June 27, 2010
New financial regulation bill a farce
The financial reform that is about to be passed is a farce. Like so much in Washington, it is strictly for the tourists. The following article from Sox First provides commentary on the legislation:
You think the Obama administration's legislation to fix US financial regulation is going to change Wall Street? You're dreaming! Nothing has changed, investment banks are a protected species in the US.This commentary provides a flavor of what the bill did not do, despite the congratulatory and back-slapping pictures of pols declaring success. The reality is that the bill will be harmful over and above the fact that it did not solve the problem.
Hailed by some sections of the media as something that will put banks on a bigger leash, the reality it does nothing of the sort.

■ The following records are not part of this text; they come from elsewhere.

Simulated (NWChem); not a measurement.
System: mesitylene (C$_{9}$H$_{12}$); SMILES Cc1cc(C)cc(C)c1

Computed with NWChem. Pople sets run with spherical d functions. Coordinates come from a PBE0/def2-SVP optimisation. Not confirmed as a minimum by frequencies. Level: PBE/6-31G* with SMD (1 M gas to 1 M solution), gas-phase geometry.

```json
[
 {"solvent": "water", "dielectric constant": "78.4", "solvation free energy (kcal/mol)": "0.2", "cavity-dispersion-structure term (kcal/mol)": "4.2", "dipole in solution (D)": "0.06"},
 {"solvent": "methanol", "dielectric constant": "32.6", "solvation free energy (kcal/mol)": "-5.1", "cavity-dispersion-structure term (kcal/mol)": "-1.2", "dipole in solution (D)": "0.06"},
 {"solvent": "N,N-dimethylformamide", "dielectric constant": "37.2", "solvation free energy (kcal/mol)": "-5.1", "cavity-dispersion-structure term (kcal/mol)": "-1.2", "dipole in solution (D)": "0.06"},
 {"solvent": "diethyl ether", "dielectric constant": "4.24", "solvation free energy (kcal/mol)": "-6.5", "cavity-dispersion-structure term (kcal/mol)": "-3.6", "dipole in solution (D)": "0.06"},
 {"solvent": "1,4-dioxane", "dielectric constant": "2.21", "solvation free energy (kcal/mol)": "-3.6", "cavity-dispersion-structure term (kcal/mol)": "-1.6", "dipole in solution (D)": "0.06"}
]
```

It's just a massive con because of the way the legislation treats derivatives, the instruments that Warren Buffett described as the weapons of financial mass destruction that destroyed institutions like Lehman Brothers. After much lobbying by Wall Street, financial firms will still be allowed to hold onto those businesses that buy and sell derivatives products like foreign exchange and interest rate swaps. It's only the riskier products, including the kind of credit default swaps that helped sink insurance giant AIG as well as certain commodity derivatives, and those traded by agriculture companies and airlines to mitigate risk, that will have to be spun off into other businesses.
The problem is that the first sort of derivatives contracts for say interest rates comprise the lion's share of business for the banks. In other words, this piece of legislation is not going to change their business model. Banks will still be putting the financial system at risk by trading in derivatives.
Joshua M Brown at the Reformed Broker describes the legislation as the Let's Not Allow Our Largest Donors To Embarrass Us Again Act of 2010. "There will be some limitation to what large banks can do on a proprietary basis, but they will still be de facto giant hedge funds, albeit hedge funds with higher capital reserve requirements," Brown writes.
Tyler Durden at zero hedge is even more blunt: "Congrats, middle class, once again you get raped by Wall Street, which is off to the race to yet again rapidly blow itself up courtesy of 30x leverage, unlimited discount window usage, trillions in excess reserves, quadrillions in unregulated derivatives, a TBTF framework that has been untouched and will need a rescue in under a year, non-existent accounting rules, a culture of unmitigated greed, and all of Congress and Senate on its payroll. And, sorry, you can't even vote some of the idiots that passed this garbage out: after all there is a retiring lame duck in charge of it all."
This legislation is just window dressing. The US administration has protected the banks who are bankrolling politicians. It does nothing to stop the next financial crisis.
It is another of these 2,000 page monstrosities with God-knows what buried in the detail. Another bill that no one has read or understands. Another bill with special interest provisions tucked in the fine print. Probably another bill, like healthcare, that has internal inconsistencies that will require on-going interpretations and modifications to make it even workable.
I have not read the bill nor seen analyses of it from the standpoint of what it does to credit allocation in the country. Others, I am sure, will analyze these aspects of the bill. There is little doubt that Congress has written new and unprecedented regulations that enable them to affect the allocation of credit. If so, and I would bet the ranch on it, this bill is another blow to free and efficient markets.
An economy cannot prosper when capital is allocated politically. Capital is scarce and must be allowed to flow to the highest and best economic uses. Instead, we will be moving more toward central planning. Washington rather than markets will be allocating more of the available capital. Your standard of living is going to decrease unless you are politically connected. Capital will flow to the Al Gore-type hucksters instead of the Bill Gates-type innovators.
Just another big step on the Road to Ruin.